Tom Lieber's Microblog

alltom.com, Archive, Currently Reading, Have Read, Micro.blog
Subscribe with RSS or @tom@micro.alltom.com

Jul 18, 2020

I used to underestimate the importance of context in machine perception, but then I read (and re-read and re-read) Fluid Concepts and Creative Analogies. It’s not just that chihuahuas look like muffins up close, or that photos sometimes have smaller photos inside them. The crux of transfer learning and generalization is that what you perceive is dependent on the task you’re solving. Douglas Hofstadter’s book is littered with analogy puzzles to drive that point home.

Consider his lab’s alphabet-based microdomain, wherein no worldly knowledge applies except the existence of letters, their predecessor/successor relationships, grouping, and counting. Here’s one example problem:

abc → abd; ijk → ?

It has an obvious solution: ijl. The rule seems to be “replace the final letter by its successor.”

abc → abd; opq → opr
abc → abd; ghi → ghj
abc → abd; tuv → tuw

You could do this all day! And things might be fine until you mechanically answer:

abc → abd; yxw → yxx(?)

Wait… this isn’t the same problem, is it? It’s like someone accidentally recorded a video upside down, or transposed the middle letters of a word. Those are problems in other domains where a naïve model produces odd results, yet more satisfying solutions come to mind almost immediately to a human, as they do for this analogy problem:

abc → abd; yxw → zxw (replace the “highest” letter by its successor?)
abc → abd; yxw → yxv (take the final letter one step further?)

What’s happened is, seeing a descending sequence of letters made the fact that “abc” is an ascending sequence (+1, +1) far more important than it was before. The task changes what we perceive in the data.
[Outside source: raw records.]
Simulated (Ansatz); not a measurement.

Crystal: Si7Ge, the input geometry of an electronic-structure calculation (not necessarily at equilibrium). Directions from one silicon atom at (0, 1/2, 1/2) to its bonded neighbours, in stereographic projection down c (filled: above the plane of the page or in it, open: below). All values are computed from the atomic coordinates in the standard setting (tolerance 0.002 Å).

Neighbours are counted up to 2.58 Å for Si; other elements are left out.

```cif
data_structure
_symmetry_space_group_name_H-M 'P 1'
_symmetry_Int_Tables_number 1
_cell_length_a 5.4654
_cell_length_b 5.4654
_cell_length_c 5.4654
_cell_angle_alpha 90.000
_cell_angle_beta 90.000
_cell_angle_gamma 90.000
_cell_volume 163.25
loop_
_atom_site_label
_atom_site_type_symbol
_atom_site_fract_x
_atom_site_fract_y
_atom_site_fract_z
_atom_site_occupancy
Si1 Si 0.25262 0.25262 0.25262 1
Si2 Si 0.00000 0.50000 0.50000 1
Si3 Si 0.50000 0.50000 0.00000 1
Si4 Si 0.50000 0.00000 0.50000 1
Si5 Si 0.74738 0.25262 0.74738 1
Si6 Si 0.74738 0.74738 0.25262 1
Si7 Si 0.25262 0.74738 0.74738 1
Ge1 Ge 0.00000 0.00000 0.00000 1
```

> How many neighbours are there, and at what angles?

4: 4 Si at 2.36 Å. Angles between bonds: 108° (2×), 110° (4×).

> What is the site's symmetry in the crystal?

Typical machine learning responses might be:

That’s clearly out-of-domain. Put a bunch of examples like that in the dataset and retrain.
The model needs to be robust to that transformation. Switch to an architecture where it’s invariant, or augment the dataset by applying that transformation to existing examples.

But consider this:

abc → abd; mrrjjj → ?

This is the letter analogy equivalent of taking a photo of a mirror. To a self-driving car, it’s like a pedestrian walking down the sidewalk with a stop sign. To a language model, it’s an essay written in Igpay Atinlay. Again, as a human, the mechanical solution that seemed sufficient for the easier problems doesn’t feel right here, and neither do any of the later iterations… yet you can find one that does with a bit of thought. And again, finding a satisfying solution requires changing the way you see the original data.

(I’m not going to provide a solution to that last problem because it’s one of my favorites. It’s discussed at length in the book and probably online, if you care to cheat. And if you’re happy with “mrrjjk” as an answer, then I have a bulletproof image classifier to sell you…)

The “classical AI” ideas coming from Hofstadter’s lab are old and, as far as I can tell, have never been successfully applied to problems as open-ended as those that we use gigantic neural networks to “solve” today in computer vision, language, etc. I spend so much time with them, though, because the way we’re going, the alternative is to spend the rest of my life locating areas of poor model accuracy, adding corresponding points to my datasets, and making models bigger and bigger and bigger… and this is more promising, potentially more rewarding, and just more fun!